Portland Press Herald, May 6, 1993
You have to wonder how many women Julio Iglesias – the archetypical Latin lover, crooner and international sex symbol – calls in a day.
“I call my wife because she’s pregnant,” he says during a telephone interview between tours at his Miami house. “Then my girlfriend, because she’s pregnant, too. Then five women call me saying they are pregnant. They sue. I don’t make love for three years now, but everyone thinks I’m father of their kids. But I’m singing all the time. You better believe me.”
Maybe about the singing.
Iglesias has sold more records internationally than anyone. Period. He’s also a master of bull, and can flirt, sing and make fun of himself in six languages.
Maybe it’s all that translating between languages, but it’s hard to get a straight answer out of Iglesias. Like the question about his love life scooping more headlines lately than his music. This past year, for example, a Spanish woman claimed Iglesias is the father of her 17-year-old son. Iglesias denies it.
“I like to be on the front page, but maybe … it bothers me,” he replies in broken English. “I make love five times a year now. And I’m doing an English album that looks like Chinese to me. Not easy for me.”
Wait a minute, Julio. First you don’t make love in three years. Now you say you make love five times a year. Which is it?
“I make love 22nd of May,” laughs Iglesias. “I have to choose the person. They have to choose me. Why the 22nd? Two and two means two times. I don’t think my body does more … Do you like red wine?”
The English album, due out later this month, will include a duet with Dolly Parton.
“I get to sing with Dolly. We choose songs, get together in two weeks. That would be sexy. I like that,” says Iglesias. “She’s a very talented person.”
Iglesias’ 1984 duet with Willie Nelson, “To All The Girls I’ve Loved Before,” won him the first of his two Grammy Awards (he won for best Latin singer in 1988), and put him in the American spotlight.
His other albums – there have been 67 – have sold 175 million copies worldwide, putting him in the Guinness Book of World Records.
Not bad for a 49-year-old former soccer player from Madrid.
Iglesias got his start in music in 1963 while recovering from a car accident that ended his soccer career and left him temporarily paralyzed. He credits a nurse – who else? – with giving him a guitar and encouraging him to sing.

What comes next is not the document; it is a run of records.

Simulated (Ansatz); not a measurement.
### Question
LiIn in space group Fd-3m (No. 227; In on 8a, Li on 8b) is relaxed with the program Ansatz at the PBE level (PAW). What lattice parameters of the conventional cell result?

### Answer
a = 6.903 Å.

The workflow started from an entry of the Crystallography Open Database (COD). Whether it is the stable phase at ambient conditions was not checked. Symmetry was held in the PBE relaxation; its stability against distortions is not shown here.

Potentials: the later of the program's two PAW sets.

He developed his music while studying English at Cambridge University, and in 1968 he released his first single “La Vida Sigue Igual (Life Goes on the Same).” It shot to the top of Spain’s music charts and made him a star.
Since then, he has traveled the world, performing a mix of Latin pop and American standards, including renditions of Elvis Presley’s “I Can’t Help Falling In Love With You” and the tender Nat King Cole ballad, “Mona Lisa.”
Some critics have complained that Iglesias’ mumbled phrasing and arrangements are overly processed, but his current U.S. tour is drawing praise. One Miami critic described a recent concert as “elegant crooning.
“He usually sings with eyes closed … and he stands in one place for most of the performance, but there’s plenty of writhing when he slides his hands across his torso and glides the microphone down his side.”
He has built his career on that sensual, caressing style. He says it’s more than a sexy stage gimmick, that it’s a way of building real intimacy with audiences.
“The concert is when you have communication with people you can make love with, when people communicate with you in a deep way,” says Iglesias. “I don’t talk about anything else but soul and brains. I love that concept, when the brains and the heart get together. That is very Latino.”
It’s also irresistible, apparently. Women around the world have showered him with flowers, phone numbers, even racy Polaroids. Take that, Tom Jones.
Iglesias may be glib about his studly persona, yet he is reluctant to discuss his extensive humanitarian work, much of it on behalf of children. He is a representative for UNICEF and has raised hundreds of thousands of dollars for it and other humanitarian organizations through benefit concerts.
“It’s difficult to say about the kids, after talking about the light things,” says Iglesias. “I’m helping as much as I can. It’s the only way I can save my life … because I am closer to hell than heaven.”